File this one under nice problems to have at age 23.

CASEY’S GRAPES OF WRATH

Another Sunday, another disappointment for Paul Casey, who did nothing to dispel his ‘Mr Thursday’ nickname, following a 65 the day before with a final-round 73 to blow a two-shot lead at East Lake.

You get the sense that this one stung a little for Casey, who declined to speak to the media afterwards. He was also in a hurry to get home to his family, with his wife having given birth to the couple’s second child, a baby girl, while he was on the road during the Playoffs.

How long will it take him to get over it? Asked on Saturday about wasting a three-shot lead going into the last day at TPC Boston a year earlier, he gave a pretty good indication.

“Probably about one bottle of red wine,” he cracked. “Used to be two or three.”

Still, Casey has been in impressive form for a while now, racking up 26 top-10s since the beginning of 2015, including seven finishes in the top-three, and has shown no signs of slowing down.

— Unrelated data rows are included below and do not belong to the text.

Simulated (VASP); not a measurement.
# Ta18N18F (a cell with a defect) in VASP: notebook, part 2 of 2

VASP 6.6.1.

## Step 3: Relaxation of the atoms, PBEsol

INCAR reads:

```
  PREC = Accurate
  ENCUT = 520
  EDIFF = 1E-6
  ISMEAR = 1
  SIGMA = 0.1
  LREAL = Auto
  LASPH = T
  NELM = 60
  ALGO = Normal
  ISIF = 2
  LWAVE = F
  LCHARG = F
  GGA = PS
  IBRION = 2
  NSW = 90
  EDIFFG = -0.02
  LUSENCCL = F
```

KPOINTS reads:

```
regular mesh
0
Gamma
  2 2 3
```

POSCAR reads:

It’s the kind of play that Europe could use next year at the Ryder Cup. Though it wasn’t on his mind last week, Casey said he will look into possibly rejoining the European Tour to again make himself eligible for the team.

MALNATI’S STANCE

Last Sunday, while the US PGA Tour was getting ready to wrap up its season, Peter Malnati, a 30-year-old journeyman pro who has bounced between the big tour and its minor-league little brother, the Web.com Tour, broke golf’s silence, becoming the first player to openly share his thoughts on President Donald Trump’s “son of a bitch” comment directed at NFL players ‘taking a knee’ during the playing of the American national anthem as a sign of protest.

Malnati posted a thoughtful, heartfelt statement on Twitter that said, in part, “So when players take a knee today during the national anthem, and the gut reaction of so many people is to call them a ‘son of a bitch’, I ask you, what do you stand for? As for me, I stand for freedom. I stand for ‘justice for all’. I stand for equality, for empathy and for compassion.'”

The reaction to the post, particularly in a sport that doglegs hard to the right politically, was more than Malnati was prepared for, even though his statement wasn’t about Republican, Democrat or race. It was about having a conversation, he said.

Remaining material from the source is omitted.